Six on Saturday 1st January

Whoops: it appears I missed December! In actual fact I was completely present for all of December, simply not in my virtual form. As I mentioned in my post the other day, in the weeks preceding Christmas I barely saw the garden in daylight which did make taking pictures a little impractical. I return to Six on Saturday with renewed vigour: refreshed by the break; fuelled by a year’s worth of mince pies (consumed in the space of a single month); and wearing a new shirt and trousers.

Back to the matter in hand: today’s Six on Saturday is part of a veritable pan-global movement, led by the indomitable Propagator. Do pop over to his site to find more garden orientated blogs and bloggers (including some from the Southern Hemisphere, if summer blooms are your thing). For my part I’ve been mostly looking at the Corydalis, along with a few bonus plants for those of you brave enough to make it to the end of the post.

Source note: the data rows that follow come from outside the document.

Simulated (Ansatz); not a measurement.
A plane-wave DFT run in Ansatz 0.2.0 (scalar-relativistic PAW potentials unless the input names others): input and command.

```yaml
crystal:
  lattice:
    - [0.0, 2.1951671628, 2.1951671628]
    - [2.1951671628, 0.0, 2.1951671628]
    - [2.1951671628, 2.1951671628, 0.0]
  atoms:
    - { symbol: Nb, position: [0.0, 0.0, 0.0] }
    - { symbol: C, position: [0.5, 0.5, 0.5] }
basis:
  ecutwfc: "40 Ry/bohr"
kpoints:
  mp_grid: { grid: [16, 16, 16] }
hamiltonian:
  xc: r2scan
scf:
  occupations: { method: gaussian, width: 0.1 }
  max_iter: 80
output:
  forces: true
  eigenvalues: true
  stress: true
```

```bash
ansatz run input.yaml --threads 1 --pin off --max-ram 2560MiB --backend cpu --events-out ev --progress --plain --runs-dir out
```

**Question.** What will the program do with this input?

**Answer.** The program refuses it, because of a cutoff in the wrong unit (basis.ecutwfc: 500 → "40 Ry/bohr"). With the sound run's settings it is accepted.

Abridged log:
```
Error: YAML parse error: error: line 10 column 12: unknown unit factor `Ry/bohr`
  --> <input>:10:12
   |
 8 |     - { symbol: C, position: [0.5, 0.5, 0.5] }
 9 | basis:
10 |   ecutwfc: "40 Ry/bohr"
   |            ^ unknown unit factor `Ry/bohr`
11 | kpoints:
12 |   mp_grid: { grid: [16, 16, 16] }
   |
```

1. Corydalis anthriscifolia

Six on saturday corydalis anthriscifolia

This is not a particularly showy plant regarding the flowers (a sort of pale blue-purple), but it’s foliage is delightful throughout the year. Just as it starts to show the strain of a season’s hard graft, the old leaves are replaced with this ferny and finely marked growth; making the most of the scant sunlight that this time of year brings. It also has the rather jolly little habit of holding droplets of water in it’s leaves. If one must have a habit, better for it to be a good one.

2. Corydalis temulifolia

Another good foliage plant, and in many respect a very similar species to our previous contender; C. temulifolia has leaves that are atypical of the Corydalis genus but it’s really only a superficial difference. Otherwise: it’s flowers provide the same pale blue-purple colour as C. anthriscifolia; in common with many herbaceous Corydalis it’s new flush of foliage arrives in late autumn; it’s new growth comes from bundles of scale leaves just like it’s relatives. These scale leaves are an interesting feature if you’re the sort of person that likes to get lost in the minutiae of the natural world, and in C. temulifolia they’re supersized; an unworldly, bulbous mass at the base of the plants. There’s a photo about halfway through this post.

Corydalis vivipara

six on saturday corydalis vivipara

Here’s a very pleasant surprise. Far from being dead as I had thought (see Adlumia fungosa at the end of the post), and as is so often the case, it’s aliiive! I bought this last year: in full flower in January. Being such an early riser, it’s evidently also early to bed, disappearing well before summer got going. It also made a home for itself a couple of inches away from where I planted it, which contributed to my thinking it was deceased. Anyhow, I’m well chuffed to see this cheeky chappy making a go of things.

4. Cyclamen mirabile

cyclamen mirabile

This Cylamen is really tiny – the pot is about 4 inches across. Somehow the delicate patterns that adorn so many Cyclamen leaves look even more impressive in miniature.

5. Hebe

six on saturday hebe

I featured this Hebe (species unknown) in a Six on Saturday back in September. At that point I mentioned how it had neglected to flower with the exception of one emerging shoot. Since then, that single flowering shoot has carried on dancing to it’s own tune. This is one confused plant. I’ve got several nicely rooted cuttings of this, so I’m afraid the parent plant is destined for the chop.

6. Lonicera x purpusii

six on saturday lonicera purpusii

I’m sure I’ll show this one later in the year too as it flowers well for a long time, but here are it’s first flowers. I got a good whiff of the scent too; it so often seems to evade me.

That’s all for now. Thanks for visiting, Happy New Year and have a great weekend!

10 thoughts on “Six on Saturday 1st January”

  1. Corydalis temulifolia is my favourite because of the beautiful leaves and you also showed us a very pretty cyclamen mirabile
    Twice is better so I wish you a Happy New Year Andrew !

  2. Happy New Year and good to see you back. I love the Cyclamen mirabile. I have a feeling I would end up talking to it like it was a small cute puppy or something. The foliage of the first Corydalis is rather splendid too.

  3. Welcome back and Happy New Year. We haven’t seen any corydalis for ages so that’s good too. Why do we keep mince pies for Christmas time? Far too tasty not to have all through the year.

  4. Happy New Year and welcome back. That little cyclamen mirabile is a cuttie. Has it flowered for you yet? I read that it smells like coconut. Did you grow it from seed?

    1. Thanks! It hasn’t flowered yet, but if/when it does I’ll be sure to have a sniff! I bought it in growth last year. I’ll see if I can dig out the receipt to see where I got it from.

  5. Nice to have a honeysuckle flowering at this time. Mine are all in berry, or were, they may have been eaten by now! Welcome back and Happy New Year (I get the feeling I am saying this twice to everyone, but I’m sure it’ll do no harm!).